Some time ago I was on patrol in a part of Los Angeles known then as now for its high level of crime. A woman driving through the neighborhood stopped me and posed some questions. She had been living in one of L.A.'s far-off suburbs, and she was contemplating a move into town where she would be closer to her job. In some ways the neighborhood would have been ideal for her. It was affordable, for one thing, and it offered handy freeway access for getting to her workplace downtown. Even when L.A. traffic is at its worst, which is to say most mornings and afternoons, she would have saved two hours on the road each day if she had moved from her current home in the suburbs.

Then came the snag: "How's the crime around here?" she asked.

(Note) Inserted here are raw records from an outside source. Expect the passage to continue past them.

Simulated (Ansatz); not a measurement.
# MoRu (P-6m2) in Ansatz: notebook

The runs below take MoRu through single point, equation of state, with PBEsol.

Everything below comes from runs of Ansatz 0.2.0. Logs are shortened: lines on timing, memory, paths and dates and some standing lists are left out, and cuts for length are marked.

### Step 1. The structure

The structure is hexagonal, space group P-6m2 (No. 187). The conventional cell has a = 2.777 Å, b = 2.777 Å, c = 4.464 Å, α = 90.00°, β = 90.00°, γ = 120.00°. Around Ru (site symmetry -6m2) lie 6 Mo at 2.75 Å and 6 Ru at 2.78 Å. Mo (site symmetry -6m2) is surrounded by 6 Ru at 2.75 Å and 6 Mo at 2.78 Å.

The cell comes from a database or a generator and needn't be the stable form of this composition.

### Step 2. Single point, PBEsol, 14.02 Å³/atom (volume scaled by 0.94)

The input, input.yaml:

I confess to experiencing a fleeting temptation to equivocate. The woman, if I can render a judgment based on that most cursory of meetings, struck me as someone who would enhance the surroundings. She seemed educated and pleasant, she was well dressed, and the car she drove reflected, if not prosperity, a certain pride of ownership. She was in short the kind of person almost anyone would want to see moving in on the block, and the kind of customer any merchant would welcome. And as a police officer in the area, I reasoned that this woman's home would be one less whose occupants would add to the neighborhood's ills and my own workload.

But I could not lie to her. The answer to her question about neighborhood crime was anything but an inducement to settle there. There had been, I told her, a gang-related murder only two days before, just a few blocks from where we were standing. Burglaries and street robberies were common in the surrounding area, and the nearby major thoroughfare, on which she would have to drive on her way to and from the freeway, was well known for the prostitutes who did a roaring trade at all hours of the day and night, a trade which often involved servicing customers in cars parked on the adjacent side streets, making for the occasional unpleasant surprise for adults and unwelcome educational experience for children.

The woman thanked me for the information, and I wished her luck in her search for a new home, which I was certain would not be in that particular neighborhood.

Despite compelling evidence to the contrary, outlined earlier this year by Heather Mac Donald in the Wall Street Journal, the notion that poverty causes crime is a myth that stubbornly refuses to slip into the grave it has long deserved. But in attacking that myth, Mac Donald concluded her column on a note of caution:

The recession could still affect crime rates if cities cut their police forces and states start releasing prisoners early. Both forms of cost-saving would be self-defeating. Public safety is the precondition for thriving urban life. In 1990s New York, crime did not drop because the economy improved; rather, the city's economy revived because crime was cut in half. Keeping crime rates low now is the best guarantee that cities across the country will be able to exploit the inevitable economic recovery when it comes.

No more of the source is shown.